Soon after, Dean was dead.

Was Dean Martin an alcoholic? I don’t know. Whatever the truth, it isn’t my way to be judgmental. After all, I’m the daughter of a brewer, and I do like my martini every afternoon at five. But that’s it. In fact, Marty and I won a major lawsuit in the eighties after the
National Enquirer
claimed he had driven me to drink! Their story claimed that I was drunk by three every afternoon. The entire cast and crew of
The Partridge Family
confirmed that was not the truth, and Marty and I won the lawsuit.

We deserved our victory, but I do know all about drink and drinking. First, because of the family business, and all those hours I spent as a child playing pool and pinball in bars, then because I was married to Jack (who introduced me to drinking), and also because one of my favorite parts was playing an alcoholic Sunshine Girl in the
Playhouse 90
production “The Big Slide,” with former circus clown and vaudeville comic Red Skelton.

“The Big Slide” was set in the 1920s. Red played Buddy McCoy, a down-on-his-luck comedian, and I played May Marley, the alcoholic Sunshine Girl who sings and dances in musicals. As my character committed suicide at the end of the play, the role gave me the chance to flex my muscles as a dramatic actress.

I only got the part through a stroke of luck. During rehearsals for “You’re the Top: A Salute to Cole Porter,” which would air on October 6, 1956, I was singing the iconic song “I Hate Men,” from
Kiss Me, Kate
, and the director of “The Big Slide” happened to be in the studio and saw my performance, which was really down and dirty. Which is how I got cast against type in “The Big Slide.”

As “The Big Slide” was to go out on live TV, the entire company rehearsed beforehand for five weeks, just as if we were preparing to put on a play in the theater. During rehearsals, I got to know Red Skelton pretty well and made the surprising discovery that his sense of humor was bluer than blue!

By another stroke of luck, when the play aired on November 8, 1956, my idol Burt Lancaster saw my performance and, as a result, offered me the part of Lulu Bains in
Elmer Gantry
, the part that would change my career, if not my life.

FIVE

If He’s Good or If He’s Bad

Carousel
opened on February 16, 1956, to rave reviews, although it didn’t turn out to be as big a box-office success as
Oklahoma!
—probably due to the darker subject matter of the plot.
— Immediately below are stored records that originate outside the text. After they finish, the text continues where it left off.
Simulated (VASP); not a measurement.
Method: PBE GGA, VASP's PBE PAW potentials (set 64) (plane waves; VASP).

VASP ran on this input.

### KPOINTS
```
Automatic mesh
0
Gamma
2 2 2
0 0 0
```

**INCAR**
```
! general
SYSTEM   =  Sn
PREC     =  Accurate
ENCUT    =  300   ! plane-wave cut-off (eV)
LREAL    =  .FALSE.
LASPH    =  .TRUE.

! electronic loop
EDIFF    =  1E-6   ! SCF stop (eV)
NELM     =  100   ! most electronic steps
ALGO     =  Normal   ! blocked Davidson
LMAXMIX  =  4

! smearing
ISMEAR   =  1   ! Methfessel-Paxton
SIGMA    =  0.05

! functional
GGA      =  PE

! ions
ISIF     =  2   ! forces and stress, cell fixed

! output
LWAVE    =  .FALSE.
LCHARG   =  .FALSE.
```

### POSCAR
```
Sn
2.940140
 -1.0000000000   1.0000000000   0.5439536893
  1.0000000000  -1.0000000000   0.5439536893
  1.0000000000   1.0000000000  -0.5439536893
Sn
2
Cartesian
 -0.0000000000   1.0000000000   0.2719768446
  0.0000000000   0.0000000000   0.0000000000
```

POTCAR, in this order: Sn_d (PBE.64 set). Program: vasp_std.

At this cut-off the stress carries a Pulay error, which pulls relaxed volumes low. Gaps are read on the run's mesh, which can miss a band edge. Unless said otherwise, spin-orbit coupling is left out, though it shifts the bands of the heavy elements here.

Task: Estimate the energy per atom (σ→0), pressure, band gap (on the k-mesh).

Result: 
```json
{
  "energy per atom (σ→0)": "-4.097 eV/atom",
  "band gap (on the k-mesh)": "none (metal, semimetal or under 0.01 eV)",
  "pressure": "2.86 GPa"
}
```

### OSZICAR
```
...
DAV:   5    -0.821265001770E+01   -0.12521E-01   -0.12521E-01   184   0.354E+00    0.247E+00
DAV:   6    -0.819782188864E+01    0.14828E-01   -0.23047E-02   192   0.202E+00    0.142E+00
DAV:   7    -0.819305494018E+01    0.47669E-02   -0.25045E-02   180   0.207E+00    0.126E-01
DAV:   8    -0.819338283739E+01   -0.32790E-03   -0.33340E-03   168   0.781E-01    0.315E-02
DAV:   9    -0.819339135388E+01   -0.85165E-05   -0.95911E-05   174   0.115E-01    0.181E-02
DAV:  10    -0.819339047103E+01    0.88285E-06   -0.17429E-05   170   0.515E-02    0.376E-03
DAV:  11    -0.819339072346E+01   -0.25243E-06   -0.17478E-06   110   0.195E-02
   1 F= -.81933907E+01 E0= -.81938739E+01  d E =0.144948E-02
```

My life, in contrast, was full of light. Jack and I got married at the Protestant Church of New Jerusalem in Cambridge, Massachusetts, at two in the afternoon of August 6, 1956, then four hours later, we performed the evening show of John Gay’s
The Beggar’s Opera
at the Sanders Theatre on the Harvard campus. During which we got married for a second time that day, onstage, as our characters, highwayman MacHeath and his paramour, Polly Peachum!

My childhood friend from Smithton, Red, was at our wedding, and so was Barbara Ruick, my costar from
Carousel
, along with Jack’s parents and mine. Luckily, my father liked Jack a lot, but my mother did not and made no bones about how she thought he was the wrong man for me. She never minced her words and told Jack to his face how she felt about him. He just laughed. But she was convinced that he was an incorrigible ladies’ man, and anytime she saw him through the years, she would always confront him about his womanizing.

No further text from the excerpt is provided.